Generative CVAE Counterfactual Detection¶

The Generative CVAE detector trains a Conditional Variational Autoencoder (CVAE) on embeddings conditioned on a binary spurious attribute. It generates counterfactual embeddings by encoding with the original attribute and decoding with the flipped attribute, then measures how a probe classifier's predictions change.

What It Detects¶

Whether a spurious (group) attribute causally influences model predictions in embedding space.
Large probe prediction shifts after counterfactual attribute flipping indicate shortcut reliance.

How It Works¶

Train CVAE: A conditional VAE learns to reconstruct embeddings conditioned on the binary group label (spurious attribute).
Train Attribute Predictor: A small linear network learns to predict the group label from embeddings.
Generate Counterfactuals: For each sample, encode with the original group label and decode with the flipped label. Latent guidance optimizes the counterfactual to actually flip the predicted attribute while staying close to the original embedding.
Evaluate Probe Shift: A probe classifier (internal LogisticRegression or user-provided) scores both original and counterfactual embeddings. Large prediction shifts indicate the model relies on the spurious attribute.

Required Inputs¶

embeddings: np.ndarray (n, d) — representation space
group_labels: np.ndarray (n,) — binary spurious attribute labels (0/1)

Optional:

labels: np.ndarray (n,) — task labels (required for probe training; if omitted, detection is inconclusive)
probe_classifier: Pre-trained sklearn-like classifier or callable

Unified API Example¶

from shortcut_detect import ShortcutDetector

detector = ShortcutDetector(methods=["generative_cvae"])
detector.fit(embeddings=emb, labels=labels, group_labels=groups)

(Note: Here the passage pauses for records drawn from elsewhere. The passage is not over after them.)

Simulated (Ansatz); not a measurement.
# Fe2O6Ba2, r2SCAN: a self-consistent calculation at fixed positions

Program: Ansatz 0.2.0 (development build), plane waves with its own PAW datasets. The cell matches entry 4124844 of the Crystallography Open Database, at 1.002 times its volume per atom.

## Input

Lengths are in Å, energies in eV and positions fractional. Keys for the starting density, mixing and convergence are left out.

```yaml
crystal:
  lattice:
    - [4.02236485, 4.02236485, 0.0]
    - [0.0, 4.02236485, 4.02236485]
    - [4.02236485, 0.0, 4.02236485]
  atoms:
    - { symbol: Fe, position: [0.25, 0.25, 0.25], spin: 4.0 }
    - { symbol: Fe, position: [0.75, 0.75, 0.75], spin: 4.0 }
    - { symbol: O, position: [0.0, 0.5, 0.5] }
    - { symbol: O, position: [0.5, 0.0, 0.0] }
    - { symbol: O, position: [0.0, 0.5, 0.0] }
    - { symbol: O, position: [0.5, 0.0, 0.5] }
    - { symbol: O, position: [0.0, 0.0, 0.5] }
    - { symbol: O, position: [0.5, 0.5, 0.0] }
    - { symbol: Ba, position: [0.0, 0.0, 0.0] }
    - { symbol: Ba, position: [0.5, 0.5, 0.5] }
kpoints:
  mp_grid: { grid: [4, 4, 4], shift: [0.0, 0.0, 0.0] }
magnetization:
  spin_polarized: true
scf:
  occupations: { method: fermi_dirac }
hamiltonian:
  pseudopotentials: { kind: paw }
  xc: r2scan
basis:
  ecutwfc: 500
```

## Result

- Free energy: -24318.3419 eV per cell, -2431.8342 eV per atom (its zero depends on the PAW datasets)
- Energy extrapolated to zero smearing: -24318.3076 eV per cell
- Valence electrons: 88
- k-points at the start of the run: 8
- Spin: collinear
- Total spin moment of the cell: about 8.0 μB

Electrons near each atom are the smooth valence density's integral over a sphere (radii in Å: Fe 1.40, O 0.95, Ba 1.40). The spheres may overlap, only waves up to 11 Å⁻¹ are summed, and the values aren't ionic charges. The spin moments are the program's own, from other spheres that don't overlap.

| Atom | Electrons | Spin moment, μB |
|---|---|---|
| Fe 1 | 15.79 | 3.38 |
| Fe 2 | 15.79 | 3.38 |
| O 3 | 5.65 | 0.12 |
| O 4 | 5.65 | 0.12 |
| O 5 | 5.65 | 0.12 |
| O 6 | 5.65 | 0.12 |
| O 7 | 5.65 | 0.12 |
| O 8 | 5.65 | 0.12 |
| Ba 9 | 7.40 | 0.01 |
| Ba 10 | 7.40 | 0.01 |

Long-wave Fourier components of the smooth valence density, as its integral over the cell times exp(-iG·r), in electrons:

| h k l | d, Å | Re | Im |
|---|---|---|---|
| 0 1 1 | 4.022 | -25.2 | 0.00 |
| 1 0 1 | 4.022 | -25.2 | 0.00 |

result = detector.get_results()["generative_cvae"]
print(result["metrics"])
print(result["shortcut_detected"])

Direct API Example¶

from shortcut_detect.causal import GenerativeCVEDetector

detector = GenerativeCVEDetector(epochs=50, random_state=42)
detector.fit(embeddings, group_labels, labels)

print(detector.results_["shortcut_detected"])
print(detector.results_["metrics"])
print(detector.summary())

Key Metrics¶

Metric	Description
`mean_delta`	Mean probe prediction shift (original - counterfactual)
`frac_large_change`	Fraction of samples with
`mean_cosine_similarity`	Average cosine similarity between original and counterfactual embeddings
`probe_accuracy`	Accuracy of the internal/external probe

Detection Rule¶

A shortcut is detected when both:

abs(mean_delta) > mean_delta_threshold (default: 1e-4)
frac_large_change > frac_large_threshold (default: 0.01)

Interpretation¶

High risk: Large prediction shifts indicate the model relies heavily on the spurious attribute.
Low risk: Minimal prediction shifts suggest the spurious attribute has little influence.
Unknown: No probe available (labels not provided).

Configuration¶

Parameter	Default	Description
`epochs`	50	CVAE training epochs
`hidden`	256	Hidden layer size
`zdim`	64	Latent dimension
`guidance_steps`	50	Latent optimization steps for counterfactual generation
`guidance_weight`	5.0	Weight for attribute-flip loss
`proximity_weight`	1.0	Weight for staying close to original embedding

Limitations¶

Requires binary group labels (0/1).
Detection thresholds are sensitive to dataset size and noise level.
CVAE quality depends on sufficient training data and appropriate hyperparameters.
Results can vary across random seeds, especially with small datasets.